Harmful algal blooms dangerous to human health and the Lake Erie ecosystem—such as the one that shut down Toledo’s water supply for two days in 2014—could become a problem of the past.
A new report shows that if farmers apply agricultural best management practices (BMPs) on half the cropland in the Maumee River watershed, the amount of total phosphorus and dissolved reactive phosphorus leaving the watershed would drop by 40 percent in an average rainfall year—the amount agreed to in the 2012 Great Lakes Water Quality Agreement between the U.S. and Canada.
Scientists believe that a drop of this magnitude would keep algal blooms at safe levels for people and the lake.
“With aggressive adoption of best management practices, it is possible to reduce harmful algal blooms to safe levels while maintaining agricultural productivity,” said Jay Martin, ecological engineer in The Ohio State University’s College of Food, Agricultural, and Environmental Sciences and co-author of the study.

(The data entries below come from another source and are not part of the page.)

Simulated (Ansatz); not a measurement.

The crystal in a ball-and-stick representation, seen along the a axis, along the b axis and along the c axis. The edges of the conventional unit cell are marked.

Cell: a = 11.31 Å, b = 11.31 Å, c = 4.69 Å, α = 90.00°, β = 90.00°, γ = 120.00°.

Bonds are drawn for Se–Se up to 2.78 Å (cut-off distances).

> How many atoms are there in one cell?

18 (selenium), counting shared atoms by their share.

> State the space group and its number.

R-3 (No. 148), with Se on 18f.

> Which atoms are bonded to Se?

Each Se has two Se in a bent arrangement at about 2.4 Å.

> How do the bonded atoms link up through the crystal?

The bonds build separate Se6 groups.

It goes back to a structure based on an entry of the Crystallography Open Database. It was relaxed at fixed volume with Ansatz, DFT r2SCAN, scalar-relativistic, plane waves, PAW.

The study, “Informing Lake Erie Agriculture Nutrient Management Via Scenario Evaluation,” was a collaborative effort between the University of Michigan as the lead, The Nature Conservancy, Heidelberg University, LimnoTech, Texas A&M and Ohio State.
It reviewed 12 approaches to reducing total and dissolved reactive phosphorus and concluded that two of them would result in a 40 percent reduction on average.
“All 12 of the modeled scenarios produced results beneficial to phosphorus reduction,” said Don Scavia, lead author of the study, environmental engineer and director of the University of Michigan’s Graham Sustainability Institute.
Of the scenarios that reached the 40 percent threshold, one was an extreme approach unlikely to be implemented, Scavia said. That extreme approach showed that 1.5 million crop acres would need to be converted into grassland to meet the targets, if no additional BMPs were employed on agricultural lands.
On the other hand, “the most promising scenarios included widespread use of in-field and edge-of-field nutrient management practices, especially subsurface application of phosphorus fertilizers, expansion of cover crops and creation of buffer strips,” he said.
The BMPs are practices farmers have successfully used for decades, said Martin, who also leads Ohio State’s Field to Faucet water quality initiative. They include subsurface fertilizer application, cover crops, fertilizing according to soil tests and installing buffer strips to intercept runoff.
Solutions must be good for both water, farmers
“The BMP scenarios are more sustainable because they can sustain agricultural productivity while improving water quality,” Martin said. “To move forward, it is most important to find solutions that both improve water quality and maintain economic returns for farmers.”
In the most promising BMP scenario, about 1 percent of the land in the watershed, or about 30,000 acres, would need to be converted to buffer strips, and about half the farm acreage would need to have cover crops and subsurface phosphorus applications. Farmers in the watershed are already implementing some of these BMPs, and so are on the way to reaching the 50 percent adoption level that would be necessary, Scavia said. A scenario that included enhanced nutrient management on all the cropland was also effective in reaching this goal.
While the BMPs are familiar to farmers, “It’s clear that broadening their use as much as needed will be a big lift,” Martin said. “What will help is the additional $41 million that USDA announced it would invest in the Western Lake Erie Basin. This represents a significant investment that would help reach the 40 percent goal.”
The U.S. Department of Agriculture’s Natural Resources Conservation Service (NRCS) announced theinvestment March 28 at Maumee Bay State Park near Toledo. The dollars will be used to support farmer implementation of conservation practices.
Funding will help implement best practices
“This, along with other innovative efforts like water trusts, cost shares, drain fee incentives, and public-private partnerships that are already underway within the Lake Erie Basin and other parts of the Great Lakes, provide examples of how to make this happen,” Martin said.
“The challenge is how to integrate and scale up these and other parts of the solution to treat the number of acres needed to see measureable improvements in water quality,” he said.
The researchers chose the Maumee watershed because it has the most impact on the Western Lake Erie Basin, where most of the dangerous algal blooms occur. Information from the study could likely be applied to other agriculturally dominated watersheds with similar slopes, soil types, crop rotations and drainage, Scavia said, but current BMP use would need to be determined.
“The study’s models provided the best available advice on both the scale and direction of change needed to meet the new load targets, and they suggested multiple pathways for it. But, as with all modeling of this sort, they may have under- or overestimated what is needed,” Scavia said.